The initial answer has to be yes, since we are adding overhead by not rendering this file directly from the WordPress environment, which is closest to the database. Moving from a headless approach to creating a WP action would be the ideal, fastest scenario. However, we don’t want to do that, we want to maintain a separation of concerns, where WP is our CMS, and the blog routes are rendered elsewhere.
This approach leads us to consider rendering the sitemap file immediately as data is received from the database. Instead of waiting for the entire dataset, we can process posts in chunks as they are sent from the database. By setting up a new REST endpoint that returns posts as chunked data, a ReadableStream
can handle each chunk, appending it to the XML sitemap while streaming the file directly to the browser. This way, the browser starts receiving the sitemap file almost instantly, and the XML is built dynamically as new data arrives.
It may sound a bit complicated, but think of it this way: We are streaming from the database to the browser by converting each post into a urlset
entry in the final XML file, each post goes through two streams:
WP (stream 1, chunk post) -> Backend (stream 2, chunk urlset) -> Browser
With this in mind, let’s dive into the code.

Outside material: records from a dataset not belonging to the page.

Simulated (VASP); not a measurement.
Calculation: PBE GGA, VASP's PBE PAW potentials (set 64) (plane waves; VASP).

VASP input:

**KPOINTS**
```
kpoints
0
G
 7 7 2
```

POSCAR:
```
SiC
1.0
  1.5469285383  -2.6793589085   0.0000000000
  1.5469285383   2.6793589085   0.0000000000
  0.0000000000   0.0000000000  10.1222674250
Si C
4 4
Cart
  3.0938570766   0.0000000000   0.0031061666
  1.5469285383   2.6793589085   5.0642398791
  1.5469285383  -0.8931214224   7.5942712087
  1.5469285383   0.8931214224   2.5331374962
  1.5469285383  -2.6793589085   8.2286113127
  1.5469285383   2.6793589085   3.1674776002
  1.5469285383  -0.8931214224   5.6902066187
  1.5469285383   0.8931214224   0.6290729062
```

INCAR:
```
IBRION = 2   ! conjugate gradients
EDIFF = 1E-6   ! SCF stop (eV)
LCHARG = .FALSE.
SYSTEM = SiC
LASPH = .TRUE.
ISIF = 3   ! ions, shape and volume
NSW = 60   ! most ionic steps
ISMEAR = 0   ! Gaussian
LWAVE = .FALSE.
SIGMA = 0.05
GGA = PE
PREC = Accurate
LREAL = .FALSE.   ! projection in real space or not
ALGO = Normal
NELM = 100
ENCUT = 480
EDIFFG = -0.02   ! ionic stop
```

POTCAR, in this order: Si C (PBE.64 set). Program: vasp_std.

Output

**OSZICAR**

Stream 1: WordPress endpoint
Chunked transfer encoding allows chunks to be sent and received independently of one another. Therefore, we query the posts in batches, collect their information, and send them one by one in chunks. We need to ensure that each JSON-encoded chunk includes its size appended at the end.
function stream_posts() {
// Set the HTTP headers to indicate a stream
header('Content-Type: application/json');
header('Transfer-Encoding: chunked');
header('Connection: keep-alive');
header('X-Accel-Buffering: no'); // Disable buffering in Nginx if applicable
// Start output buffering and flush
ob_start();
// Fetch posts in batches
$query = new WP_Query([
'post_type' => 'post',
'posts_per_page' => 10,
]);
while ($query->have_posts()) {
$query->the_post();
$post_data = [
'title' => get_the_title(),
'link' => get_permalink(),
'excerpt' => get_the_excerpt(),
'date' => get_the_date('c'),
'modified' => get_the_modified_date('c'),
'content' => apply_filters('the_content', get_the_content()),
];
$json_chunk = json_encode($post_data) . "\n";
// Output the chunk size in hexadecimal, followed by \r\n
echo dechex(strlen($json_chunk)) . "\r\n";
// Output the chunk data
echo $json_chunk . "\r\n";
// Flush the output buffer to send data immediately
ob_flush();
flush();
}
// Send the final chunk to indicate the end of the response
echo "0\r\n\r\n";
// Clean up
wp_reset_postdata();
ob_end_flush();
exit; // Terminate the script to prevent WordPress from adding any further output
}
Stream 2: XML file
We do the same as the WP endpoint, but on the blog rendering side. We open the second stream to the client while keeping the first stream connection open:
const sitemapStream = new ReadableStream({
async start(controller) {
controller.enqueue(
`<?xml version="1.0" encoding="UTF-8"?>\n` +
`<urlset xmlns="http://www.sitemaps.org/schemas/sitemap/0.9">\n`
);
for (const url of staticUrls) {
const staticUrlItem = `
<url>
<loc>${url.loc}</loc>
<lastmod>${url.lastmod}</lastmod>
<changefreq>${url.changefreq}</changefreq>
<priority>${url.priority}</priority>
</url>
`;
controller.enqueue(staticUrlItem);
}
for await (const post of streamFromWordpress('/stream-posts')) {
const sitemapItem = `
<url>
<loc>${post.link}</loc>
<lastmod>${new Date(post.modified || post.date).toISOString()}</lastmod>
<changefreq>weekly</changefreq>
<priority>0.8</priority>
</url>
`;
controller.enqueue(sitemapItem);
}
controller.enqueue('</urlset>');
controller.close();
},
});
return new Response(sitemapStream, {
headers: {
'Content-Type': 'application/xml',
},
});
And that’s it. The result is an average reduction of more than 100ms.